Uganda is one place where this has happened again and again. The old president is removed, and then his supporters are declared enemies and either excluded from participating in elections or massacred. When that still doesn’t work, other methods are used.
The 1980 elections were held after the overthrow of the notorious Idi Amin, who had alienated all Western nations. The West wanted his predecessor Milton Obote to return, rather than the once-dominant Baganda people, represented by the Democratic Party, being allowed to run the country. Though the Democratic Party got fractionally more votes than Obote’s UPC it won 25 fewer seats because many UPC candidates were elected unopposed. Strangely enough, they had stood in Baganda areas known to be Democratic Party strongholds.
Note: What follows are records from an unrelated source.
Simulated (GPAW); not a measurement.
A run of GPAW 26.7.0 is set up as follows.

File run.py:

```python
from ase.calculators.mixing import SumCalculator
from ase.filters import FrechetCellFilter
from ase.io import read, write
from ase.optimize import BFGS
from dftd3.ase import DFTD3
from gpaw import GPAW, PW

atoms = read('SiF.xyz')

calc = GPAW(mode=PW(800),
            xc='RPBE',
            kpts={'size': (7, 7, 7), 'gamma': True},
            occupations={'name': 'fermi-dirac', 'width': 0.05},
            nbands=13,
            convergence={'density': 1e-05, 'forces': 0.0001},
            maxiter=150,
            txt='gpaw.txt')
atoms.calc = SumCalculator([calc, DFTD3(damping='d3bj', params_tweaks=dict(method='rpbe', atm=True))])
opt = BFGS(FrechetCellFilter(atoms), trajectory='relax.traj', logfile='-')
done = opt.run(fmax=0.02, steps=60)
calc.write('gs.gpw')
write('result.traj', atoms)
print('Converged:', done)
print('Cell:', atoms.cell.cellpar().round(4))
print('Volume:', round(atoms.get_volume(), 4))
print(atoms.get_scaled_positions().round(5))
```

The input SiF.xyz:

But often restricting choice has the opposite effect. You end up with a bunch of people all as bad as each other, because no one has ever had to respond to public opinion. In such cases, the opposite is done: a new saviour is parachuted in from nowhere as the favoured son of the Western sponsors who provide the only way out of the mess the politicians are alleged to have made, though it was those who restricted public choice who actually created this problem.
Spinning Yeltsin
Russians remember who gave them Yeltin, and how they did it. There was even a movie made about it. Even today the media is speaking of how highly paid and catered US advisors used polling company methods, focus groups, negative campaigning and rigging polls to ensure that Yeltsin won that election. This was followed by the wholesale looting of Russia under the guise of market economics, conducted by hired gun economic advisors, often funded by USAID and the World Bank. So this practice isn’t going to end anytime soon, if ever.
Writing the book again
In this field as in any other, if you want to see what the US wants to do anywhere given the chance you look at what is happening in Georgia. Georgians are used to both these methods being used. After the overthrow of the first democratically elected Georgian president Zviad Gamsakhurdia, with Western help, all the parties which supported him boycotted subsequent elections.
When the West got tired of its poster boy Shevardnadze it promoted Saakashvili to replace him, and after him Bidzina Ivanishvili, who was only necessary because no opposition politician in situ had any credibility. In all three cases, the public was left in no doubt what the West wanted and would get. Elections were meaningless, because the people would have to kick their Western sponsors out to change anything, and no one knows how to do it.
Jeffrey Silverman, Veterans Today Bureau Chief in Georgia, has seen it all. This is what he had to say about the forthcoming Georgian elections in a recent interview with the Georgian media:
“Whoever has the most money and government support will win, and that is already decided. Like it was before, with the UNM, the Georgian Dream has all the material resources it needs because it is the majority party. The margin of victory will not be large, but just enough for the winning party to claim “free and fair” elections.
“Georgian politics are really much more complicated than that, but much of the problem as to why “multi-party democracy” does not work in Georgia derives from who controls the media and the people’s level of education. Real issues are not being discussed, and elections are more a beauty contest about who has the best looking family and most impressive dog. Debate is non-existent or superficial at best.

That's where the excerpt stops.